If anything, it’s a pretty safe bet to say that the power hungry, evil witch character we see on the silver screen is far from the norm. Witchcraft does not revolve around the “I’m so much better than you” game or the revenge storyline.
Witches Do Not Have To Come From Witches
We are all familiar with the plot: a person comes to find out that they come from a line of practitioners. They are meant for magickal greatness. Their story develops and unfolds through courses of the trials and tribulations of becoming a witch.
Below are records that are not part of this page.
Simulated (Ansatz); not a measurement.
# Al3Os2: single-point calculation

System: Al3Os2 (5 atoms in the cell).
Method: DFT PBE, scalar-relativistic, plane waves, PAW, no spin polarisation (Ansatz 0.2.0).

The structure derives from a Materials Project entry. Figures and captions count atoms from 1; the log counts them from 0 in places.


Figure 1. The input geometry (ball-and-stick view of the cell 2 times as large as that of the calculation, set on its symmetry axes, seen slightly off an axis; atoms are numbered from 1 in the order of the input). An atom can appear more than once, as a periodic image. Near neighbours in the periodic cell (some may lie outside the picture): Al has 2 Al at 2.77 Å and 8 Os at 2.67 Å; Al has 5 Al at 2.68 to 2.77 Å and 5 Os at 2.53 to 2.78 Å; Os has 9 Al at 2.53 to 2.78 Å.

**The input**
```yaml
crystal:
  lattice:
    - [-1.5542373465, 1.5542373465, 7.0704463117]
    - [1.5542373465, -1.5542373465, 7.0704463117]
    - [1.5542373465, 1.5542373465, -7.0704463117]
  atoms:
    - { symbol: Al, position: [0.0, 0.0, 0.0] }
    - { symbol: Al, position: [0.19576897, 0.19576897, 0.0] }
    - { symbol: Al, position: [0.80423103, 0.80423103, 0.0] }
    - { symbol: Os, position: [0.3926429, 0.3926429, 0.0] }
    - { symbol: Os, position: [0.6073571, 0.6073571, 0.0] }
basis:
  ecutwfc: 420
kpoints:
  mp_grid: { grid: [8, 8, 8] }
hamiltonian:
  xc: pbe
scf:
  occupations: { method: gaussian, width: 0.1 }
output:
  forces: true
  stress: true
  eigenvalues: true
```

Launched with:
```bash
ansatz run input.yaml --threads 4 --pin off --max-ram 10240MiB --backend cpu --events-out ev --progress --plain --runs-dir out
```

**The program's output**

Witchcraft is not designed this way.
Hereditary witches do exist, yes. Even so, this does not exclude those pursuing witchcraft who do not have “magickal blood” running through their veins. Every single human being possesses abilities that can be studied and explored and cultivated. There are not any prerequisites to becoming a witch.
Witchcraft Is Genderless
Here again we see the pattern of Hollywood categorizing characters into boxes; this time it’s male or female. According to the media, Witches are female and Wizards are male. Sometimes, Hollywood even likes to interchangeably use the term ‘Warlock’ with ‘Wizard’. Little do they seem to know is that a warlock is a malevolent practitioner.
Truth is, witchcraft is genderless. Gender-fluid, gender-nonconforming, nonbinary, trans, male, or any other self-identifying term chosen – everyone can be a witch. While it is true that the past holds many, many stories of women and their connection with witchcraft, that does not discount that there are TONS of other witches who are not women.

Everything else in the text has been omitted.